The parties have agreed that the items purchased or leased for XXXXX were machinery or equipment; that the purchaser was a manufacturer as described in SIC Codes 2000-3999; and that the machinery and equipment is used in a manufacturing facility in Utah. XXXXX asserts that the machinery and equipment purchased for XXXXX qualifies as "new or expanding operations" which are not "normal operating replacements," as contemplated by Utah Code Ann. '59-12-104(15) (XXXXX).  It was on that basis that XXXXX did not pay sales and use taxes on the machinery and equipment purchased and installed in XXXXX.  Contrawise, the Auditing Division claims that the XXXXX facility does not constitute "new or expanding operations" and the machinery and equipment installed therein are "normal operating replacements" within the meaning of the statute.

XXXXX claims entitlement to the exemption from sales and use taxes under Section 59-12-104(15) under either of two alternative theories.

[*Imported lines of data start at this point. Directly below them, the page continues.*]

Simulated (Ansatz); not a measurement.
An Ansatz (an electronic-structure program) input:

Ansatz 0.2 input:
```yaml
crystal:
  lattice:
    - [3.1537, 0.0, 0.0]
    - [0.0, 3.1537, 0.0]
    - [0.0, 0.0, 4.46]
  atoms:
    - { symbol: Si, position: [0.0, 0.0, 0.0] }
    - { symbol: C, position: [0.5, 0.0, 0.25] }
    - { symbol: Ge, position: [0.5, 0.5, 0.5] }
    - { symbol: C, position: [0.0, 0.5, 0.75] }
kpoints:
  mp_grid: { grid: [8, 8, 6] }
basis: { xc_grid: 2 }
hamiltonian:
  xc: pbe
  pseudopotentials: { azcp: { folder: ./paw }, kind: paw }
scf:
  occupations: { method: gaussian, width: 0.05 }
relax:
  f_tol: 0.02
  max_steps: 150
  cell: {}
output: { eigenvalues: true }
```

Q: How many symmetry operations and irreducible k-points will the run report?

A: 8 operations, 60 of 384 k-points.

The first theory of XXXXX is that XXXXX is a new manufacturing facility integral to and built as a continuation of the XXXXX expansion, and as part of the expansion, the machinery and equipment purchased for use in XXXXX was a step towards achieving the production capacity intended at the outset of the XXXXX expansion.  Without XXXXX, XXXXX contends, production capacity would not have been achieved.  Therefore, XXXXX claims, XXXXX did not replace anything.  XXXXX termed this analysis the "XXXXX" theory.


The second theory of XXXXX is that even assuming that XXXXX is not a continuation of the XXXXX expansion, XXXXX is a new or expanding operation as compared to XXXXX and that the machinery and equipment purchased for use in XXXXX are not normal operating replacements of the equipment destroyed in the XXXXX explosion.  XXXXX termed this analysis the "XXXXX" theory.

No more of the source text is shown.